The Power of Dialogue
I am part of a unique church with three language groups, each bound by a particular culture with immigrant parents who spent most of their childhood outside the US. These parents now face a huge cultural, generational, and social challenge in connecting with their children. “How do we equip parents to connect with their children?” This has been a constant hurdle we are faced with. One response we took into action was to hold Family Forums for our children, youth, and parents. We sensed a need to create safe platforms to address current issues our next generation is facing.
Recently, the topic of the forum was “sexuality”.
A panel of educators from the church led the forum. Teachers in the preschool, elementary, and high school age groups each shared how the world is shaping our children’s worldview of sexuality. We presented the idea that all people are born as sexual beings. This was God’s design. We see signs of this as early as an infant growing in his first year, being stimulated by certain bodily touches. While this age group may simply realize and explore their body parts, we see how sexual identity is sadly and destructively shaped without a guided biblical worldview.
In the early years, we see manifestations of sexual promiscuity through a little girl’s flirtatious personality and dress. In the elementary schools, we see children openly talking about “sex”, as many reside in homes where the television is available without restrictions. We see teenagers falling into depression and insecurity as the world of social media has become the primary voice of their sexual identity. Our children will begin to form a worldview on sexuality from an early age—who will we allow to shape this in them?

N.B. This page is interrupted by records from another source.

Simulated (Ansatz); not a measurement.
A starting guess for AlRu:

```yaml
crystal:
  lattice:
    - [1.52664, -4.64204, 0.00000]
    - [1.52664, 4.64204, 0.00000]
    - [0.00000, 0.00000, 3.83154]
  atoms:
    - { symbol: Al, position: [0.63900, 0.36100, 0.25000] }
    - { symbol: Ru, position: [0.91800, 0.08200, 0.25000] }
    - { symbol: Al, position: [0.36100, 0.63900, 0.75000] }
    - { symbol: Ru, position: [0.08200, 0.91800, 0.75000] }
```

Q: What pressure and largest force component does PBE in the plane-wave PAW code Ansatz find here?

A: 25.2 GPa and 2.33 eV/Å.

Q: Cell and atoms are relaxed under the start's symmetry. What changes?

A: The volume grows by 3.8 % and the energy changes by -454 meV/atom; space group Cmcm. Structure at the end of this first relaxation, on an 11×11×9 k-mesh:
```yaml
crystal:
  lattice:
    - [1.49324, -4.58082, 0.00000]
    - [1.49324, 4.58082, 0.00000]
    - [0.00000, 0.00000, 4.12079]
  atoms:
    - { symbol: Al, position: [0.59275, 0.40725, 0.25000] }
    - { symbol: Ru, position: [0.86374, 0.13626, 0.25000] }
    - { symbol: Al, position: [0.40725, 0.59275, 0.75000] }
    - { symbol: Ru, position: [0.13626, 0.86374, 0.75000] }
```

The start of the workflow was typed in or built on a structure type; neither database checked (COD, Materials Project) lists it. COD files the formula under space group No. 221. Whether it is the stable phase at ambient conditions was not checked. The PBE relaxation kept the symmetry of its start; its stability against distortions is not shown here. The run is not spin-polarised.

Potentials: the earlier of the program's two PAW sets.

Parents confessed their lack of engaged dialogue with their children on this topic. It can be a very private topic as many of them never had such conversations with their own parents. Many parents felt ill-equipped to give a proper response that is age-appropriate to their children. Unfortunately, many parents live in a world of secrecy and shame as they themselves struggle with sexual sins. How can they talk about sexuality when they cannot overcome their own battle?
While the church could have spent the forum talking about the do’s and don’ts of sexuality education, we took an approach that would challenge parents to sense the deep need and urgency to create dialogue with their children. Often, our next generation does not want to be lectured at. They want to be heard. They need to process what they hear and see. They need to be asked questions, to realize they can think for themselves. We are not raising puppet Christians, merely focused on their outward behavior and actions. Rather, we must engage with the heart. It is not a 1-2-3 step process, but it is having a place in the hearts of our children for them to know it is safe to talk to mom and dad about this issue (among all others). They would not be judged or shut down if they are struggling with gender confusion nor would they be forced to end friendships with children of same-sex parents. We are not compromising our biblical standards in creating dialogue. Rather, we are slowly shaping our children’s worldview through the power of dialogue.
Schools are trying to create “safe places” for children. They are already making changes to create gender neutral bathrooms and even adopting the term “they” in the singular form. While the world strives for safe places, how are the church and families creating safe places for our children to process what they are exposed to and possibly engaged with? How are we equipping our children to embrace God’s truth, heart, and thoughts? Are we askable parents and church leaders, where children feel safe to talk to us? The harsh truth is that our children will learn about sexuality from somewhere, from someone. Will we be the primary voice that shapes our children’s worldview? Will we be the “safe place” for our children?
Do not conform to the pattern of this world, but be transformed by the renewing of your mind. Then you will be able to test and approve what God’s will is—his good, pleasing, and perfect will (Romans 12:2).